Motorcyclist fatalities decreased by 6.4% in 2013, reports the National Highway Traffic Safety Administration, marking the first year-on-year decrease in the U.S. since 2009 and only the second recorded since 1997.
According to NHTSA’s Fatality Analysis Reporting System (FARS) data, 4,668 motorcyclists died in traffic accidents in 2013, down from 4,986 fatalities in 2012. At 6.4%, motorcyclist fatalities represented the largest percentage decrease as compared to deaths from passenger vehicles, trucks, pedestrians and cyclists. Overall, motorcyclist deaths represented 14.3% of all U.S. traffic fatalities in 2013 compared to 14.8% in 2012.
While a decrease in rider deaths is good news, the numbers are still disproportionately high considering the number of motorcycles on the road. The 2013 report did not have the latest figures on registered vehicles or total miles traveled but the 2012 numbers are telling.
According to NHTSA, there were 8,454,939 motorcycles registered in the U.S. in 2012, representing just 3.2% of all registered vehicles. NHTSA also reports motorcyclists logged 21.298 billion miles in 2012, or just 0.72% of the 2.969 trillion miles traveled by all motor vehicles in the U.S. By those figures, NHTSA says 23.4 motorcyclists died for every 100 million miles traveled, a fatality rate 26 times larger than passenger cars. There may have been an decrease in deaths in 2013, but unless motorcycle use increased dramatically last year (highly unlikely) motorcyclists still died far more often than they should.
For those participating in the ABATE debate, the FARS data counted 1,854 fatalities among riders not wearing helmets in 2013, down from 2,039 in the previous year. The actual figure is likely much higher however, as researchers only knew whether helmets were worn in only 41% of the fatalities reported. States without universal helmet laws reported 11 times as many fatalities (1,704) as states with universal laws (150).

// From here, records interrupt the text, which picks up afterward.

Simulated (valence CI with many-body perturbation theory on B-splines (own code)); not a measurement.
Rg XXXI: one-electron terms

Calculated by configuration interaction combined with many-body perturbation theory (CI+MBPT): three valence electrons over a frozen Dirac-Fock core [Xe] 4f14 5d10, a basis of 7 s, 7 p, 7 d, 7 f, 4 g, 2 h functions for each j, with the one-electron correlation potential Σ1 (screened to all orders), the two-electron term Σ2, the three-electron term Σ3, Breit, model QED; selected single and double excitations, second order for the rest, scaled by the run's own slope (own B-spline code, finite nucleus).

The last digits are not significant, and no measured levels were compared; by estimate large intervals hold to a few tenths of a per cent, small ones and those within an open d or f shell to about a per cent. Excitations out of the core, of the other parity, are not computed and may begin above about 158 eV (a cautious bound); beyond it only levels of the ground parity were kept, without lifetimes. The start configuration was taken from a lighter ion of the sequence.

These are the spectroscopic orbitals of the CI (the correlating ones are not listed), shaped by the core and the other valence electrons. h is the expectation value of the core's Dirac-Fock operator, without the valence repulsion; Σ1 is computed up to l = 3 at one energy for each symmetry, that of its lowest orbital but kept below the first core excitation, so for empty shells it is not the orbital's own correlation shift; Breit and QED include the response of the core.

While helmet use continues to be a point of contention, motorcyclists appear to be getting the message about drinking and riding. The data attributed 1,296 motorcyclist fatalities to alcohol-impairment in 2013, down 8.3% from 1,413 in 2012.
NHTSA also found that there were fewer non-fatal motor injuries in 2013 compared to the previous year. The FARS data reports approximately 88,000 motorcyclists injured in 2013 compared to about 93,000 injured in 2012.